Substitution in Definite and indefinite Integrals

Question

Why can't we substitute $(x-2)^2=t$ in the Definite Integral $$\int_0^3(x-2)^2dx$$? And what about the same Substitution in the indefinite integral $$\int(x-2)^2dx$$

Answer 1

You can definitely substitute $(x-2)^2$ for $t$ in the integral. However, you would also have to to change $dx$ into $dt$ to able to integrate it. Hence substitution has to be done wisely in order to bring the integral into a simpler standard form. It is the same for definite and indefinite.

Also know that in definite integral, the limits change when $dx$ is replaced.

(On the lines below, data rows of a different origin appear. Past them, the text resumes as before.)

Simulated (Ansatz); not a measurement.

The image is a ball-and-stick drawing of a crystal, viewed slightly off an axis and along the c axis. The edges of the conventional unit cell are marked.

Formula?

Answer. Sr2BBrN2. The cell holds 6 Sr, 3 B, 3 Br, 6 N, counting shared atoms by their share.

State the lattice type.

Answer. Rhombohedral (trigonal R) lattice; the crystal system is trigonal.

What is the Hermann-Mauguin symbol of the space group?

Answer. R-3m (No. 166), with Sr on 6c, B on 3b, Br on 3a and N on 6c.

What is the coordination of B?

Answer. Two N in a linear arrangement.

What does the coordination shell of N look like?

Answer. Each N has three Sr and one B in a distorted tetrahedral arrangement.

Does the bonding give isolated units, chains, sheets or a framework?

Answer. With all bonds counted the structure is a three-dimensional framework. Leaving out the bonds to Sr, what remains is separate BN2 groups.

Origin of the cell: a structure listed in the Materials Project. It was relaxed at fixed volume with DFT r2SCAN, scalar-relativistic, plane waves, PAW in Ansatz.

For the proposed problem, the easiest way to integrate would be to simplify $(x-2)^2$ to $x^2-4x+4$ and then its simple.

Answer 2

In definite integrals in the domain $(a,b)$ of integration a substitution $t=g(x)$ needs to be continuous and monotonic (increasing or decreasing with out max or min). Otherwise, the subitution is bad one. Interestingly, a bad substitution can be made to work by reducing/breaking the domain of integration. For instance, $t=\tan x$ is a bad substitution for $(0, \pi)$ but it works well for $(0,\pi/2) \cup (\pi/2,\pi)$.

In this question $t=(x-2)^2$ has minimum at $x=2$ in the domain $x\in (0,3)$ so let us break the domain as

$$I=\int_{0}^{2} (x-2)^2 dx+ \int_{2}^{3} (x-2)^2 dx$$ Next, now we can use $$t=(x-2)^2 \Rightarrow x= 2 \mp \sqrt{t} \Rightarrow \mp \frac{1}{2} t^{-1/2}$$ as $$I=\int_{4}^{0} t~ (-\frac{1}{2}t^{-1/2} )~ dt+ \int_{0}^{1} t ~(+\frac{1}{2} t^{-1/2})~dt= \frac{8}{3}+\frac{1}{3}=3.$$ Which is the same as obtainedotherwise directly without a subtitution $$I=\int_{0}^{3} (x-2)^2 dx=\frac{(x-2)^3}{3}|_{0}^{3}=3.$$

Answer 3

(1) The reason is that the function $(x-2)^2\mapsto t$ defined on $[0,3]$ by $(x-2)^2=t$ is not monotonic. Thus, it has no well-defined inverse.

(2) You can make this substitution if you want to use the indefinite integral to compute a definite integral on an interval where the above function is monotonic.